# An Improvement to CoSaMP but not to Supspace Pursuit?

Noting the similarity between the two,
Maleki and Donoho generalize CoSaMP and subspace pursuit (SP) into Two-stage thresholding (TST).
Given $$\vx_k$$, $$\vr_k$$, and $$s$$, TST with parameters $$(\alpha,\beta)$$ finds
$$J := \mathcal{S} \left [T_{\alpha s} ( \vx_k + \kappa \mathbf{\Phi}^*\vr_k ) \right ]$$
where $$0 < \kappa < 1$$ is a relaxation parameter,
and $$T_{\alpha s}(\vy)$$ nulls all elements of $$\vy$$
except for the $$\alpha s$$ ones with the largest magnitudes,
and
$$\mathcal{S}(\vy)$$ returns the support set of a vector $$\vy$$.
TST then thresholds again to find the new support
$$\Omega_{k+1} = \mathcal{S}\left [ T_{\beta s} ( \arg \min_{\vx} || \vu – \MPhi \MI_{\mathcal{S}(\vx)\cup J} \vx ||_2) \right ]$$
where $$T_{\beta s}(\vy)$$ nulls all elements of $$\vy$$
except for the $$\beta s$$ ones with the largest magnitudes,
and the $$N$$ square matrix $$[\MI_{J}]_{jj} = 1 \; \forall j \in J$$, and zero elsewhere.
The new solution $$\vx_{k+1}$$ is then computed by
$$\vx_k = \arg \min_\vx || \vu – \MPhi\MI_{\Omega_{k}}\vx||_2.$$
Obviously, when $$(\alpha,\beta) = (2,1)$$,
TST becomes similar to CoSaMP;
and to become similar to SP, $$\alpha = \beta = 1$$.
However, it appears similarities can be deceiving.

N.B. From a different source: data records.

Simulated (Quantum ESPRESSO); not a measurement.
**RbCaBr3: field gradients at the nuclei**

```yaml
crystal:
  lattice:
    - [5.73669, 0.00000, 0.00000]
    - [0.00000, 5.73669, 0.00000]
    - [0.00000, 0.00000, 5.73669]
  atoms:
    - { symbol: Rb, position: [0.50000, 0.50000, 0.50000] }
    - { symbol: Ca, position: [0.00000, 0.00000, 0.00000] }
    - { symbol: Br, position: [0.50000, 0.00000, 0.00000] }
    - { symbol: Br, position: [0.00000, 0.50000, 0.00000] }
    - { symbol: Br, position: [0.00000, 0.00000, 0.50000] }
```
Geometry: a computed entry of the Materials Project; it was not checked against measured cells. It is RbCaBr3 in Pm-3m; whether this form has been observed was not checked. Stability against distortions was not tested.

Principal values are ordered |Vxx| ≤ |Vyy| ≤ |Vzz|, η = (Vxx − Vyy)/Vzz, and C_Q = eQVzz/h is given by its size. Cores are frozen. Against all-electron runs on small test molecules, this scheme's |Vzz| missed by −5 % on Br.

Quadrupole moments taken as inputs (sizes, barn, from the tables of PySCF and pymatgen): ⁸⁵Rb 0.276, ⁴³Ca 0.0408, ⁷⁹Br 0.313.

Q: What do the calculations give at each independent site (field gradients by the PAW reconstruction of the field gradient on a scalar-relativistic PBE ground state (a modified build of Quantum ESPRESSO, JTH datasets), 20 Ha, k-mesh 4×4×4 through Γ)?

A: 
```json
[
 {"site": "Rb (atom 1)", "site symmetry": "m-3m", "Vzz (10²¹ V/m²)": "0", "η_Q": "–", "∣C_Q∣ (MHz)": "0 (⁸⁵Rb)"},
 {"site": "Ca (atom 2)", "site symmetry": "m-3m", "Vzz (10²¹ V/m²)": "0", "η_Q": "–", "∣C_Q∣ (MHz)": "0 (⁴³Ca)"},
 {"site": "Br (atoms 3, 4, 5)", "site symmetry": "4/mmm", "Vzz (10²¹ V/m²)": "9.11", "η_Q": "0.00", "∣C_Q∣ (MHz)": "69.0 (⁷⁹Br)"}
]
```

Needell and Tropp present CoSaMP in the following way.
First, given a sparsity $$s$$ CoSaMP finds the support
$$J := \mathcal{S} \left [T_{2s} ( \mathbf{\Phi}^*\vr_k) \right ].$$
CoSaMP then thresholds again to find the new support
$$\Omega_{k+1} = \mathcal{S}\left [ T_s ( \arg \min_{\vx} || \vu – \MPhi \MI_{\mathcal{S}(\vx)\cup J} \vx ||_2) \right ].$$
(In my own twice corrected implementation of CoSaMP, I make sure a magnitude is above numerical precision before I include its index in the support.)
Dai and Milenkovic present SP in nearly the same way, except in the first thresholding step they select $$s$$ indexes instead of $$2s$$.

One iteration of CoSaMP and one iteration of TST are only equivalent when
$$\mathcal{S} \left [T_{2 s} ( \vx_k + \kappa \mathbf{\Phi}^*\vr_k ) \right ] = \mathcal{S}(\vx_k) \bigcup \mathcal{S} \left [T_{2s} ( \mathbf{\Phi}^*\vr_k ) \right ].$$
And similarly for SP and TST,
$$\mathcal{S} \left [T_{s} ( \vx_k + \kappa \mathbf{\Phi}^*\vr_k ) \right ] = \mathcal{S}(\vx_k) \bigcup \mathcal{S} \left [T_{s} ( \mathbf{\Phi}^*\vr_k ) \right ].$$
As long as thresholding is non-linear, TST will not produce the same results as these.
So what happens if we redefine the first thresholding step of CoSaMP and SP?

Below we see for five indeterminacies the probability of exact recovery of CoSaMP using each of the thresholding definitions as a function of sparsity for compressively sensed sparse vectors with non-zero elements distributed normally. (I selected $$\kappa=0.6$$ since Maleki and Donoho find that produces quite good results.)
The extra term appears to really help the performance of CoSaMP as envisioned by Needell and Tropp (red is original). Keep in mind that CoSaMP knows the true sparsity of my signals, so these are upper limits of its performance.

For the same types of vectors, however,
this extra term appears to really hurt SP.
The version envisioned by Dai and Milenkovic
perform the best by far (red is original).
Again, SP knows the true sparsity of my signals.

Finally, let’s look at the performance of TST and SP for these same signals. Below we see that, for SP as envisioned by Dai and Milenkovic. Though TST does not know the real sparsity of the signal, I am surprised that its probability of exact recovery decays so much faster than SP. And it looks to me, TST here is acting like CoSaMP above without the extra term in the first thresholding step.

So the puzzler is: why does this extra term really help CoSaMP, and why does it really hurt SP?